Much has been said in recent months about the importance of bringing more investment to parts of the UK, such as the North of England, where economic growth opportunities have been less forthcoming than in other parts of the country.
Today, the Aldersgate Group published its latest report, Setting the pace: Northern England's low carbon economy, which illustrates how the low carbon economy is already bringing much needed investment to regions across the North of England, with 136,000 people now employed in the sector. It argues that a coherent national low carbon policy and more support by devolved authorities could help unlock further growth.
Early investment is already paying dividends
Low carbon investment in the North is wide-ranging. It includes projects as varied as Jaguar Land Rover's £5.8m investment in its press shop near Liverpool to support aluminium recycling, Nissan's electric car and battery plants employing over 2,000 people in Sunderland and the development of a low emissions industrial zone in the Teesside, scoping out carbon capture and storage technology (CCS) and hydrogen production. There's also the huge offshore wind investment by Siemens, Associated British Ports and Dong Energy in Hull, which will see up to 1,000 people directly employed in offshore wind blade manufacturing and an expected average of 1,600 people employed in the construction of offshore wind farm projects in the Humber out to 2020 at least.

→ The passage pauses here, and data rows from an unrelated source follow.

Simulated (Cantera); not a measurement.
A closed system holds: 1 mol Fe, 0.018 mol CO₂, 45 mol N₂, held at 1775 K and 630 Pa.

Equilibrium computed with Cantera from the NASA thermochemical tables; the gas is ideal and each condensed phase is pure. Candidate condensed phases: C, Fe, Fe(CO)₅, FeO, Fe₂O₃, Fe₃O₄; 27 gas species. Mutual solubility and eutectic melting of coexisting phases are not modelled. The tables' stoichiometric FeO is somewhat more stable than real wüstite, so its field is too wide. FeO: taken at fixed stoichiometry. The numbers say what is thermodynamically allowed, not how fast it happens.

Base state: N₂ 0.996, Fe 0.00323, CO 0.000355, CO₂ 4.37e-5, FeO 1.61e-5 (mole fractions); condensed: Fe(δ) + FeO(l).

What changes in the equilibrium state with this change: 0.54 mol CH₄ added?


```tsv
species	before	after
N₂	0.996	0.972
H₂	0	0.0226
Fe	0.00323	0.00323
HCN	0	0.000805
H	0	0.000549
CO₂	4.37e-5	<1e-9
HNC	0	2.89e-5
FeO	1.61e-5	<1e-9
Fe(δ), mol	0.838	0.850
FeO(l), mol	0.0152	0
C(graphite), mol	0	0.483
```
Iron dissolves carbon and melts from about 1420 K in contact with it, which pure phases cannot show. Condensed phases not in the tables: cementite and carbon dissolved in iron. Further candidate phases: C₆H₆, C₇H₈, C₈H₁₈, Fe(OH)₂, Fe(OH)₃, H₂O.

This investment isn't just about conventional grey infrastructure. Yorkshire Water's peatland restoration in the Pennines and the intertidal wetland project in Alkborough, Lincolnshire are all about improving the region's natural resources, reducing the risk of infrastructure damage from flooding and supporting other key industries such as tourism. Considering that Yorkshire and the Humber and the North West of England were identified as the third and fifth biggest flood risk areas in the UK respectively by Flood Re, or that the Lake District generates over 16,000 tourism related jobs, these projects are far from insignificant.
Importantly, low carbon projects are bringing new investment to parts of the UK, which have seen limited economic opportunities in recent years. According to a recent report from the Joseph Rowntree Foundation, 10 of the 12 cities ranked highest on its index of relative decline are in the North of England.
This investment also takes place in a context where the low carbon sector is becoming an important part of the UK economy. A recent report from the Office of National Statistics showed that the UK's low carbon and renewable energy economy had a direct turnover of over £46bn in 2014, involving around 96,500 businesses across the country. There is scope for much further growth. With increased commitment worldwide to tackle climate change, as evidenced by China and the United States recently ratifying the Paris climate agreement, the international market for low carbon goods and services is going from strength to strength and was already valued at $5.5tn in 2015.
BEIS is well-placed to accelerate regional low carbon development
To ensure the North of England can increasingly benefit from these growth and employment opportunities, action is needed at both the national and local level.
Nationally, a detailed emissions reduction plan from the new Department for Business, Energy and Industrial Strategy (BEIS) will be essential in attracting further low carbon investment. This should set out how the UK intends to meet its target to cut emissions by 57 per cent by 2030 under the 5th carbon budget and how it intends to attract the private sector investment needed in energy efficiency, low carbon heat, power and transport infrastructure. A new strategy to support the development of carbon capture and storage technology, based on the learnings acquired in previous programmes, would also be welcome.
This needs to be coupled with concerted action at the local level. Devolved authorities need to more systematically identify and champion low carbon opportunities in their region and should be empowered to do so under the ongoing negotiation of devolution, city and growth deals. As shown by the significant investments recently made in renewable energy and engineering training at the Hull College Group, University of Hull and the University Technical College in Scunthorpe, greater co-operation between devolved authorities, the private sector and local educational bodies to equip the local workforce with the right skills is also essential.
BEIS Secretary of State Greg Clark has already recognised the importance of local action by turning his ministers into "local growth champions", so they can build relationships with Local Enterprise Partnerships (LEPs) in their respective regions. This is an opportunity to use the industrial strategy to emerge from this new department as a way of bringing low carbon investment to those parts of the UK that need it the most, whilst also helping the UK compete in the fast-growing global low carbon economy. These are two themes that are core to Theresa May's vision of a Britain that "works for everyone" and one that punches above its weight on the global stage.
The low carbon economy is bringing essential investment to the North of England and could do much to deliver Theresa May's future vision of Britain. Its continued growth deserves the full support of the new government and devolved authorities.